Useful Hints And Tips - Storing Herbs And Spices

Heat, light and age are the three worst enemies of herbs and spices, so do not store them in glass jars, which are out on display in the kitchen. Instead, consider dedicating a small cupboard or a drawer to your ingredients, as this will keep them as cool and as dark as possible. Spices such as turmeric, curry powder, ground cloves and paprika should always be stored in glass or metal containers, as there is a danger that they will erode their original packaging over time. Ideally, all herbs and spices should be transferred to airtight containers, once opened (and a paperclip over the top of the bag does not count as airtight!)

There are some experts who recommend replacing spice stores every six months. In fact, individual herbs and spices have shelf lives which vary widely. For example, ingredients like vanilla pods have the shortest shelf life, as do seeds like sesame and poppy – they generally do not keep as long as spices. If green herbs lose their colour and scent, it does not mean that they are inedible, but it does mean that they have lost their potency and should be replaced. You should keep a note of use-by dates, when you transfer herbs and spices to personal containers, by writing it in pencil on the label, so it can be rubbed out and re-written with each refill. It might sound like an obvious piece of advice, but never top up partly used containers with new spices - always wash and thoroughly dry containers before refilling.

The best way to avoid waste (and save money) is to buy SMALL packets of those herbs and spices which you use rarely. See our Mini-Bag range for inspiration.


In the UK, it is not always possible to grow everything that you might need throughout the year, and not everybody has the facilities for growing. There are some people who do not have access to the fresh herbs now available from larger food stores. In this case, keeping some essential dried herbs is a good way to extend the range of recipes which can be created all year round.

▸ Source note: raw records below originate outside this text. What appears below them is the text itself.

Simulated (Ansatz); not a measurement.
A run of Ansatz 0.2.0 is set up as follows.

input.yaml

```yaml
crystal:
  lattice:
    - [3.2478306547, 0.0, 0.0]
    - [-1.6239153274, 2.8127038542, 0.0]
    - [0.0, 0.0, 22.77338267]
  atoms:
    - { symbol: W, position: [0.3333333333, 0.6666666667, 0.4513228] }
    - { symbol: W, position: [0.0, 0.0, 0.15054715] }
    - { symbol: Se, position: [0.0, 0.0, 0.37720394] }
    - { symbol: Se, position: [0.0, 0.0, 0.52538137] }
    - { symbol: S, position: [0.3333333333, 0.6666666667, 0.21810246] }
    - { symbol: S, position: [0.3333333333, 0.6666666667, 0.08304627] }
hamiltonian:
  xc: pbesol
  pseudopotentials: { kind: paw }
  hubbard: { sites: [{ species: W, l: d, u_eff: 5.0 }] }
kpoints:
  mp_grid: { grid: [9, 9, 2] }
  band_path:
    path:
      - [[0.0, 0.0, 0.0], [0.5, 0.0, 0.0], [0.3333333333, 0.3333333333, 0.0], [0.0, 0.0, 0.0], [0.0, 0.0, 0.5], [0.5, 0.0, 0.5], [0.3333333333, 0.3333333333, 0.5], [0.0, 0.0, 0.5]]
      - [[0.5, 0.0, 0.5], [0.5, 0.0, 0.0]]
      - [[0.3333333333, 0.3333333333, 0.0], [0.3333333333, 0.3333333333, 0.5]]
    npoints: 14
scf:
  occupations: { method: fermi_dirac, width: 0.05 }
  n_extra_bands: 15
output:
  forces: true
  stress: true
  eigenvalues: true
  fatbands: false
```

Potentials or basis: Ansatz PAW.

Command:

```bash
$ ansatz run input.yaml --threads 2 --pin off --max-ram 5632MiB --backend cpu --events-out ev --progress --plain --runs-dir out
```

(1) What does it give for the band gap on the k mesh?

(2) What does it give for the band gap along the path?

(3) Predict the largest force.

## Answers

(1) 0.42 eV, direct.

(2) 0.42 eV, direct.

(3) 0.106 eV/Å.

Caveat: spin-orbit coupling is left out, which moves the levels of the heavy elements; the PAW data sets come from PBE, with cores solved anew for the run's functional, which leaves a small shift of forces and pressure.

Dried herbs are more concentrated than fresh herbs, so you should use smaller quantities. The recommended conversion is to substitute teaspoons for tablespoons. So, two teaspoons of dried oregano would equal two tablespoons of fresh oregano, (these measurements rarely have to be exact, so you can use personal judgement, if a recipe calls for `a handful’ of a spice).

Sometimes, dried herbs and spices cannot be substituted for one another. For example, using dried herbs to make pesto is a recipe for disaster. Generally, the degree to which fresh herbs are a central component of a dish will dictate how successfully they can be substituted for dried herbs.

Do remember that ground ginger cannot be used as a substitute for root ginger, as the flavours are completely different.

It is the case, however, that dried herbs can be just as good as fresh herbs in most circumstances. For example; in a salad dressing, or in any dish where dried herbs become saturated. Sauces, stews and casseroles can be very successfully flavoured with dried herbs. In fact, ingredients like bay Leaves are almost never used fresh. Plus, bread making is another area where dried herbs can be more successful than fresh ones.


Allergies relating to herbs and spices are rare, with only 2% of all cases being definitively linked to the consumption of this kind of ingredient. However, three spices have been identified by the EU as requiring specific labelling. They are as follows:

  • Celery Seeds
  • Mustard
  • Sesame Seeds

If an allergy is present, the reaction to these ingredients can be severe (as severe as for peanuts), so cooks are advised to prepare dishes carefully, in order to avoid accidental contamination. This means using separate cooking containers, separate stirring and serving utensils and washing hands after handling these ingredients. It is helpful to inform dinner guests of their presence within a meal, before it is served – just in case somebody does have an allergy. If young children are present, it may be sensible to avoid serving these particular ingredients altogether, unless you have checked for allergies with their parents first.

Sufferers may also have to take into account the botanical relationships between products, and each person (or their parent) will develop their own list of herbs and spices which need to be avoided. A cook can help with this by listening carefully, and taking a practical approach. One of the main problems which allergy sufferers face is disbelief, and the attitude that `a little bit cannot do any harm.’ In fact, a little could be very dangerous.

If the allergy sufferer is a relative, and you are likely to be cooking for them regularly, it is well worth understanding their problem, so that they feel like your house is a safe haven. Do remember that allergies are not static, and that children are prone to grow out of them, so a strict regime of avoidance may gradually be relaxed, as foods are carefully re-introduced under controlled conditions. This does NOT mean that they were never allergic to the food in the first place! In summary:

  • Be kind, as life for an allergy sufferer can be hard enough, without cooks being frustrated about the extra effort it takes to feed them.
  • Double check ingredients which you are not sure about; sufferers will not mind being asked. 
  • Everyone else can eat what they want, but cross-contamination between their food and food destined for the allergy sufferer must be avoided.